The Structure of Generic Storage Costs

Users' expectations of storage seem to scale with the tremendous rate of hardware improvement. Users expect ever larger quantifies of data to be durable and highly available everywhere, including at work, at home, and via nomadic devices. They also expect information to be accessible on different platforms, and at exponentially decreasing costs. Unfortunately, this collective set of needs is relatively expensive to provide, and does not largely follow the exponentially decreasing cost of basic hardware.

The reason these needs have not tracked cost improvements is primarily that, as hardware storage costs decrease and the amount of data increases, the total cost of storage ownership becomes dominated by administrative costs, and, secondarily, that the needs require more than the cheapest commodity components can deliver. While it is true that one can fit a desktop PC with storage at exponentially decreasing cost, for most users, doing so does not meet the criteria of networked availability and durability. For availability, the storage needs to be on a server that can be accessed from any number of computing platforms; similarly, availability requires that the platform be something more than the simplest node, involving a hardware RAID or a variety of other features. For durability, the storage needs to be backed up or otherwise copied, which for administrative reasons generally means the bytes live on a server, which is subject to rigorous backup procedures.

Administering Storage

The cost of providing storage to users today is dominated by administrative costs, and, left to its own devices, the situation will only grow more pronounced. For example, one IT operation reports the following breakdown of storage costs for operating a 2 TB NAS system [14]:

Costs For Operating a 2 TB NAS System Used By 8000 Users:

Environment: 2%
Housing: 2%
Drives: 7%
Backups: 34%
Admin: 55%

In our own EECS department, the figures are perhaps more striking. It currently costs us $144/GB/year to provide a user with storage, broken down as follows: UCB EECS Cost of Providing a GB of Storage in a 3 TB System Used by 1400 Users:

Initial hardware purchase price 12.09%
Annual backup 68.75%
Hw/Sw maintenance 1.73%
System adm/management 17.43%

We suspect that the accounting of backups and administration is somewhat different in our own case and that of the cost figures cited by [14]. In our case, the backup costs are further divided up as follows:

Hardware 32.15%
Supplies (tapes) 40.34%
Staff 22.51%
Administrative overhead 5.00%

In any case, the implication seems clear: The cost of storage hardware per se is a small, and decreasing, fraction of the overall cost of storage. Moreover, the cost of tape backup is a high-order term. In effect, if we were provided with hardware free of cost, the overall cost of delivering fully loaded storage to our users would shrink by about 12%.

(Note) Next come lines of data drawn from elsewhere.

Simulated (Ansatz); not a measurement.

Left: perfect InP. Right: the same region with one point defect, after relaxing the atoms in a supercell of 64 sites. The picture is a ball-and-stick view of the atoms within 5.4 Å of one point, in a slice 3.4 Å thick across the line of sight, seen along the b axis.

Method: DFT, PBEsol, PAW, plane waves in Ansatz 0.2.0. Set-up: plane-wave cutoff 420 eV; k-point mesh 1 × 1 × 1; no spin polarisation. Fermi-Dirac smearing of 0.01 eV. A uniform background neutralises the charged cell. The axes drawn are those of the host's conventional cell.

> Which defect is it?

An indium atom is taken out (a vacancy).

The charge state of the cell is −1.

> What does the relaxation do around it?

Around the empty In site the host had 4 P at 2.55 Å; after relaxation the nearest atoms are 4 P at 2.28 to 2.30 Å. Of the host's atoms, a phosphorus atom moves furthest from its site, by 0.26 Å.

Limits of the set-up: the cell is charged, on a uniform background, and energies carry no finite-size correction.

One may hope that the tape industry will come to the rescue, but there is good reason to believe that this will not happen. Thus far, tape has not kept pace with the rapid advance in disk storage capacity and cost. For example, recently, a 40 GB DLT tape (raw capacity) was priced at about 25% more than a 40 GB EDIE disk drive (~$50 vs. ~$40). And the economics of the industry may be such as not to motivate more rapid change. For data distribution and personal backups, other storage media will probably continue to dominate: Floppy disks are suitable for megabyte purposes, CDs for up to 650 MBs, and soon, writable DVD for up to 5 GB. These capacities of a useful order of magnitude for the needs of most PC users; and so, not surprisingly, while almost every PC comes with a CD drive and a disk drive, very few PCs employ a tape drive. Moreover, CD and DVD drives are manufactured for consumer markets much larger than the computer market, and it is credible that the hard disk manufacturers will eventually ship many more disk drives for the personal, home, automobile audio, and video market than they will for the computer market, continuing the already advanced displacement of tape from the consumer market. In sum, the tape industry does not benefit from the high volumes of the PC industry and consumer markets, and hence does not sustain the same level of investment as does disk and other technologies.

The high cost of tape backup up may not be worth the cost either. Backing up a petabyte at 1GBps would take 12 days, so common "full dump" strategies have to be revisited. By the same token, the time to restore a site from tape after a disaster is so large that using tape to do so may be a poor option, as it can take many days to restore a site under the most optimistic assumptions. Also, the reliability of tape-based archival and backup systems has been called into question. Convincing data on the performance of tape during disaster recovery is hard to come by, but anecdotal evidence of failures of supposedly backed up data is all too common. (From what we have been able to gather, reasonably high-end tape systems have good hardware performance, provided that tapes are not re-used frequently. Then, most errors are human errors, which can be avoided by bar-coding tapes, and other good, but, in the end, costly, administrative practices.)

As a result, disk as an alternative for tape backup is emerging. Affordable disk-to-disk (D2D) storage systems now are available in a variety of formats, and, although merits of tape versus disk will still be debated, purely disk-based systems are now a real possibility. Moreover, such systems would appear to have a number of desirable characteristics: They would better support incremental rather than full-partition backup, would provide faster and better random access to data, could possibly be cost-effective with respect to tape, and may be less subject to the sort of human error which may compromise disaster recovery.